You Are Here: Johnny Abegg, Filmmaker/Editor

Johnny Abegg

You Are Here, Nathan Myers

Before I knew Johnny Abegg, I knew his blog. Some friends had posted links around the social networks, and Abegg’s post ran a bit deeper than most. It held my interest.

Johnny Abegg is a Byron Bay introvert, artist, surfer, freelance-whatever-ist. His blog is part of a larger blog collective called Common Ground, spanning music to surfing to bohemian fashion to organic eating. Hard to categorize, really. It’s about Byron community. In one post, Johnny interviews a local musician by setting up the video camera and walking away for 20 minutes. In another, he loses a GoPro camera and posts the raw video of the camera doing its own thing (until recovered). He knows interesting people. He makes photos, videos, words and artwork together as one. He surfs well, and approaches both waves and wisdom on his own, introspective terms.
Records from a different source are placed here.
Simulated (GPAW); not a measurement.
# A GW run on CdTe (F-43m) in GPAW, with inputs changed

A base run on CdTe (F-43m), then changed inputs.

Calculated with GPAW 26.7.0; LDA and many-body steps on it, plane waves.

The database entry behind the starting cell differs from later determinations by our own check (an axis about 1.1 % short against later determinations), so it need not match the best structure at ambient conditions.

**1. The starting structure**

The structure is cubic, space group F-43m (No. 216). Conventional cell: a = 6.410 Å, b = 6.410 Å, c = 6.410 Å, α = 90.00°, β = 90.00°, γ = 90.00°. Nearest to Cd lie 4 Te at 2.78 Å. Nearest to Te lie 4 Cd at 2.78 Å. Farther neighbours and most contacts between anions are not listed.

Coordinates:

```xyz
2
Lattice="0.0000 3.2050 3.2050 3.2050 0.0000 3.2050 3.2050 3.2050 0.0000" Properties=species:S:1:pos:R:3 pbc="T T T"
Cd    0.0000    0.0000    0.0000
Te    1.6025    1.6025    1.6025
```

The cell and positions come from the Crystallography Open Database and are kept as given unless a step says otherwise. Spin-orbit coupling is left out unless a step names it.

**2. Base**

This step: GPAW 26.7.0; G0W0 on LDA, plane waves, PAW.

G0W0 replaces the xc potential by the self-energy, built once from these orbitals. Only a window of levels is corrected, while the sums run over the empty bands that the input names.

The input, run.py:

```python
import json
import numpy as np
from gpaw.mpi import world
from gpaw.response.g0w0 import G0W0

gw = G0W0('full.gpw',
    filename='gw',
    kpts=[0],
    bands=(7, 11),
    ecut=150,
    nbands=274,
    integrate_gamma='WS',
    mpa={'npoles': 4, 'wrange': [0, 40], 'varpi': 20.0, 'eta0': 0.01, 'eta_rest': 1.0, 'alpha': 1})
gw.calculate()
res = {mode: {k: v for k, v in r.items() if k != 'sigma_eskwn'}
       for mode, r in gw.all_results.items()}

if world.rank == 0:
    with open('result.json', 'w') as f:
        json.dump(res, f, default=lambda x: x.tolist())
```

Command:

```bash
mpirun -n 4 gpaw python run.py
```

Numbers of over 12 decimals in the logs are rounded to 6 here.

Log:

I flew to Byron to edit a film project and we hired Johnny as our hands-on-the-keys guy (he’s also a whiz with the Final Cut Pro). Over a stinky, unhealthy edit-week of sitting side-by-side with Johnny (during which time he ate mostly nuts and berries, never complained about long hours and edit-madness, and seemed not to own a shirt at all), I learned about a few quirky film projects he’d made (Bay of the Dead, On Credit, Two Weeks), his organic local blog collective and his affinity for Charles Bukowski.

Having no other form of human contact during this week…Johnny was my only option for a YAH interview. And a good one at that:

SURFING: How did your movie On Credit come about?

JOHNNY ABEGG: That was my third year doing the WQS. I was struggling, had no sponsors, and I basically just really wanted to crack it – making the tour had been my dream since a very young age, so I just wracked the whole thing up on credit cards.

How much, all in?

Four cards. $27,000 debt at the end of it all.

What place did you finish?

Like 190th or something. [Laughs]

Which hurt more – the debt or the result?

It was a great experience. It opened up a new door for me. Doing the WQS made me realize that I wasn’t a competitive surfer. From such a young age, that was all I thought I wanted, but I had to learn that it wasn’t where I was going.

And you did enjoy the filmmaking aspect of it?

Yeah. That was accidental. I just brought a handicam along because I figured it made a good story. I knew there were heaps of young surfers struggling along to do the tour out there, so I just thought I’d document my trip. I didn’t know a thing about filming or editing, but I thought, when I get home I’m going to turn all this into a film. Took about 9 months and during that time the WQS had passed me by and I was on this fully new path.

So the next logical step was a surf-zombie film?

Bay of the Dead. Yeah, that came about a year later. Just messing around with friends.

What’s the story on that?

A good Kiwi mate, Jason Collins, he’s got a real eccentric mind and he wanted to do this zombie surf flick. It was just fully slapped together. A mate came up with the name Bay of the Dead, and we started slapping it together. Full D-Grade zombie surf-flick movie. Pretty funny.

No regrets?

Nah, that was one of the funnest movies I’ve ever made. Probably the worst, too. 



What other movies have you made?

I made an experimental surf film that was just quotation marks [“…”], that was just a dark and surf heavy. Pretty experimental. And Two Weeks was one I did last year, just completely personal. Just an introspective tale about turning 29 and asking myself some personal questions. Just went down to the Tasmania bush to get some perspective on life – totally not surf related at all.



Do you enjoy editing…or is it just work?

It goes in waves. I was getting burned out, but it’s been cool coming back in and seeing all this come together. This is an inspiring project. [Note: Johnny’s been editing together the collected sections of Taylor Steele’s Innersection project.]

What do you take away seeing the pool of young filmmaker projects that create Innersection?

I think it’s such a great initiative. It’s great to empower indie filmmakers to have a voice and be seen out there. The digital medium is so good for that.

Do you own any shirts?

[Laughs] Yeah, well it’s been so hot lately. I guess I haven’t put a shirt on a in a while, huh?

Maybe you could buy one on credit?

I’m still trying to get that paid off.